During the sermon he had something to say about himself. “I’ll be sixty-six years old on de fo’th day uv dis coming July. I set out ter seek de salvation uv my Gord in 1839. I have never been in any school, but I spent some months trying ter learn ter spell. I wuz converted in Marse Sam Hargrove’s terbakur fac’try in dis city, on de 25th day uv July, 1839, and frum dat day I have know’d dat Gord had anintid me wid de Holy Ghost ter preach de Gorspil uv His Son.”

You couldn’t hear Jasper say that and doubt. He seemed to assert a mastery over me from the start as to his sincerity. It was impossible, moreover, to question the honesty of anything he said. He made another remark at the outset which made everybody smile, but it was not a frivolous smile by a long shot. He said he was so ignorant when he first felt he must preach that he thought maybe God wouldn’t want a man to preach who could not read, and that maybe the devil had put that notion into him. Then he stopped, and with a decided smile he said, “I got a notion dat ef de debbul put dis thing in me, den he wuz a bigger fool dan I ever thought he cud be. I don’t think he hav made much by settin’ me out ter preach ef he did fer I done knocked his kingdom hard blows many a day, but arter more dan forty years servin’ my Gord I know who I hev b’lieved. I feel dat wenever I stan’ up in His name, de Lord is wid me.”

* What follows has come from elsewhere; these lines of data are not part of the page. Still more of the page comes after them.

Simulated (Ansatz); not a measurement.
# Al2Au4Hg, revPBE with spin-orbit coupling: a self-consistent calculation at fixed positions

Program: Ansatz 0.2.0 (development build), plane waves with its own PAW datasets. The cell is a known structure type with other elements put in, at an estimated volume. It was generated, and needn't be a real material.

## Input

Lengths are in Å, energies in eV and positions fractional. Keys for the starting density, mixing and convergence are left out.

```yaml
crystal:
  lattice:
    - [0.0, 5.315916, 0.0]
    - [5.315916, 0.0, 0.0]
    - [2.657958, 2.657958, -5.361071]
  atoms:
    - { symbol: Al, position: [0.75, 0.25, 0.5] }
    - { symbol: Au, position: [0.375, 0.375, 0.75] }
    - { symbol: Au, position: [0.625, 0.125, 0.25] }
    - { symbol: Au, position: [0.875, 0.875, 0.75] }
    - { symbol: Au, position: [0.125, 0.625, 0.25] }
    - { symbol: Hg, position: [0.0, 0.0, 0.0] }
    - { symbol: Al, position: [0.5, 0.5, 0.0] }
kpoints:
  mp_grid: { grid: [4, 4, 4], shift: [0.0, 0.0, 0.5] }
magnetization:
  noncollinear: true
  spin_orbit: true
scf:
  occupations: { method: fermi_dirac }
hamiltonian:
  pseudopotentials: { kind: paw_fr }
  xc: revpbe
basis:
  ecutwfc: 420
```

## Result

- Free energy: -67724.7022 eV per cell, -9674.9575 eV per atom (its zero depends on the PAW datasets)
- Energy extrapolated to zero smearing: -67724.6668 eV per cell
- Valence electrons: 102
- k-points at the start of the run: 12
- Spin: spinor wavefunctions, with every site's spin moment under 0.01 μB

After these remarks he gave out his text and started in.

“Ef I don’t prove ter you by de word uv my Gord ter day dat de sun do move, den I ergree never ter preach agin es long es my head is ’bove de clods. I spek ebbry lady an’ gentl’man presunt dis evenin’ ter say wedder wat I say is so or not, arter dey hear wat I hav ter say. I’ll speak out’n de Bibul, an’ I want evrybody ter mark de words dat I giv ’em.”

I found that Jasper had a keen eye for business. He did things according to the book. He had ferreted out of the Bible every passage that bore upon the motions of the sun, and he had them all printed in a sort of tract. A copy of these passages he placed in the hands of every one who could read and wished to follow him. He stumbled considerably over the big words, but he skipped none, and kept along, and when he would read a passage he would ask to be corrected if, in any small degree, he had not read it as it ought to be. He was greatly set on doing clean work, and not seeming to be willing to fool anybody.

After reading a passage, then “the fun” would begin. He would pluck out of it the part that helped his argument, and it was a sight to see him with this passage as if it were a broad sword. He would charge upon his antagonists, shouting and laughing, and whacking them as he went until he would close that part of his work in a storm of eloquence. How he did move the people! He moved with the stride of the conqueror.

I am not skilled in religious reporting and cannot undertake to follow Jasper in that fusillade of comment and criticism with which, for a full hour and a half, he bore down upon his adversaries, crashing and scattering them as he went. A few of his sayings, however, stuck. He drove them into my flesh like fangs, and possibly a concrete show of them may help outsiders towards a conclusion as to what Jasper is after.

His text, so far as I could see, was not within ninety-five millions of miles of the question as to the movement of the sun. It did however suit exactly for that part of his sermon which had to do with the Lord as the defender of His ancient people. He grew vivid in picturing ancient Israel travelling through the great wilderness, and in showing how God delivered them from all their foes.

His wonder as an orator broke out in unmeasured splendour as he portrayed the power of God at the crossing of the Red Sea. A pathetic spectacle were the Hebrew slaves, as they fled out of Egypt pursued by the embattled legions of Pharaoh. As the Lord’s people, as he called them, got hemmed up with the sea in front of them and the great armies charging in the rear, he actually made the people cry in dread and terror lest these refugees should be totally extinguished. The scene was so lifelike and overmastering that shudders swept through the crowd, and women were wild with actual fright. Then when Moses came; when the rod was stretched over the sea and the waters, as if appalled by the presence of the Lord God, began to part and roll back until they left a clear passage between;—why everybody could see it. It was as plain as a great road in the broad daylight, and as the Hebrews, with revived hope, in solid columns, moved across, his people took fire; they literally shouted the children of Israel over. Jasper himself was leading the host, cheering, shouting to them not to be afraid, and telling them that God would bring them safely through. It looked to me as if half of the women were clapping their hands or dancing, and the other half were rolling off the benches in the excess of their rapture, as the last of the children of Israel came trudging out upon the banks.